This one has always been mysterious to me; I have never, in 20 years of programming, ever made this mistake; nor have I ever had to fix a bug that was caused by it. I generally do insert the braces anyway on the basis of almost a cargo-cult theory that someone else might make this mistake, but only because of received wisdom floating around on newsgroups an the like.

Mind you, much of the C code I've co-maintained for the past while is compiler source, and compiler developers may be more attuned to seeing structured text as a parse tree.


I have never, in 20 years of programming, ever made this mistake

Good for you!

But fortunately you put the braces in anyway, because the person who touches the code after you might be more prone to the mistake.

I almost never misspell things. I might therefore be tempted to believe that spell checkers are a pointless and annoying waste of time. But not everyone has the same brain as I, and experience has taught me that there are lots of people who can't spell well, many of whom are actually really good writers. I'd assume that the optional-braces problem is a cliche for a similar reason.


I agree with you here. Never happened to me, and I've never seen it happen.

Another one is if(0 == some_thing). It seems clever and I try to use it, but if you write if(some_thing = 0), the compiler just warns you. So there's no real point in doing this.


IME, working with large groups of developers on a correspondingly large project where quality varies widely over different bits of code was the quickest way to learn to be grateful for such little syntactic annoyances that however helped catch bugs (or better, prevent them) quickly.

The problem with compiler warnings is, unless you have a warning-free base build, they're difficult to see. And in turn, a warning-free build more or less depends on the very first developers to have turned the warning flags on while they were checking in stuff like mad trying to get someting to ship.

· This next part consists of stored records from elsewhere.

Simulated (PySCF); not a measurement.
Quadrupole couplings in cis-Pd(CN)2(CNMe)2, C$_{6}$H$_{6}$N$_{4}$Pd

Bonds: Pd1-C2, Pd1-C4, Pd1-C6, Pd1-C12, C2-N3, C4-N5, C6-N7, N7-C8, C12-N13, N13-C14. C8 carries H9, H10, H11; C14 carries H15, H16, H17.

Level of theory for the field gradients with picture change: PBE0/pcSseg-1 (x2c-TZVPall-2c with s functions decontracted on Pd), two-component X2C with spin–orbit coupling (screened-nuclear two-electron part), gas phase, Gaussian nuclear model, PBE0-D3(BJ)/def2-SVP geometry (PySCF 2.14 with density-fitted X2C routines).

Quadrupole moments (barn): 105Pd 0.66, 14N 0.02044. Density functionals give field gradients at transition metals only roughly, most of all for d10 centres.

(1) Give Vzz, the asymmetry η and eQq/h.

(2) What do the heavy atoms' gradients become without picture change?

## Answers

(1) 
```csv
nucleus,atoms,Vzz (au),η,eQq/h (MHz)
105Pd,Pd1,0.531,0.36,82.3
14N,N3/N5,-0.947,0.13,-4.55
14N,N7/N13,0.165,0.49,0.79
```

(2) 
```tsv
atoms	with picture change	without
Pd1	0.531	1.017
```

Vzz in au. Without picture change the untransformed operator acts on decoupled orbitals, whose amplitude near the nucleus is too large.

So, yeah, I could claim that I don't too many such silly mistakes (and that might even be true), but I can both understand and approve of such coding standards.


Luckily, I've never worked on a non-open-source C project with anyone but myself. So my builds are warnings clean :)


I fixed a bug in ldap2dns because of this type of error, IIRC, it had to do with SRV records.


My rule is that a simple conditional without braces can go on one line:

    if (not_true) return;
Anything longer goes on the next line, within brances.


My rule is if it's all on one line (even if complex) no braces. But if it's two lines, or if there is an else, then put in the braces.


I have to agree missing braces in general bugs me and often causes accidental bugs.